---
name: msom-data-analysis
description: Use when executing and reporting the analysis for a Manufacturing & Service Operations Management (M&SOM) manuscript — proving structural results and running numerical studies for analytical work, or estimating and stress-testing identified effects for empirical work, plus meeting M&SOM's data-and-code replicability policy. Executes the analysis designed in msom-methods.
---

# Analysis & Replicability (msom-data-analysis)

## When to trigger

- Proofs are drafted and you need a numerical study that earns its keep
- Estimates exist and you must defend identification and robustness
- A reviewer says "the result is an artifact of the assumptions/specification"
- You are preparing the data and code disclosure M&SOM requires

## Analytical work: proofs plus a disciplined numerical study

M&SOM's dominant tradition is **analytical/stochastic modeling**, so rigor is judged first on the **proofs** and then on a numerical study that does real work:

- **Proofs**: state results as propositions/theorems; full proofs go in the online supplement (≤ 16 pages for a new submission). Verify monotonicity/convexity/threshold or base-stock structure rigorously.
- **Numerical study**: use realistic parameter ranges; quantify the *magnitude* of the structural effect, the value of the proposed policy versus benchmarks/heuristics, and the cost of relaxed assumptions. Report instance generation, seeds, and solver/settings so results reproduce.
- **Sensitivity**: show which assumptions bind and how conclusions move as primitives (demand variability, lead time, cost ratios) change.

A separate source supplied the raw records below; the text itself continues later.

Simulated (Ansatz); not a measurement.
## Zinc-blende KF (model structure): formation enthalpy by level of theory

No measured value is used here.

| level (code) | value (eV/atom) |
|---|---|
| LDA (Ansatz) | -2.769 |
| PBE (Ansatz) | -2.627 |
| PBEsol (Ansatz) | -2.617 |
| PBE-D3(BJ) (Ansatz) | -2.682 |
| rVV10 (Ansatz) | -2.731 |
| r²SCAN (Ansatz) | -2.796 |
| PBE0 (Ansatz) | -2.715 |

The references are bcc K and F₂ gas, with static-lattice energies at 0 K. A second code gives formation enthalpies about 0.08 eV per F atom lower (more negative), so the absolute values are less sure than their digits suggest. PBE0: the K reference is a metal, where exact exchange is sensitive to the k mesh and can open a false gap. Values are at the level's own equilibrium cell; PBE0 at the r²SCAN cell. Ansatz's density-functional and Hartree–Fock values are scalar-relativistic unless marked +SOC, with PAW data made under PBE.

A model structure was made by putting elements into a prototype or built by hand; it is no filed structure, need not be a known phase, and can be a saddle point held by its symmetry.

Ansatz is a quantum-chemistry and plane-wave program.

## Empirical work: identified effects, not correlations

- Defend the **identification** designed in `msom-methods`: parallel-trends/event-study evidence for DiD, first-stage strength and exclusion for IV, density/covariate-balance for RDD, model fit and identification for structural estimation.
- Treat operational decisions (capacity, inventory, staffing, routing) as **endogenous**; address selection and simultaneity explicitly.
- **Robustness**: alternative specifications, samples, and operational measures; cluster standard errors at the operational unit; report effect *magnitudes* in operational terms (units, hours, dollars), not just significance.

## Replicability policy (M&SOM / INFORMS)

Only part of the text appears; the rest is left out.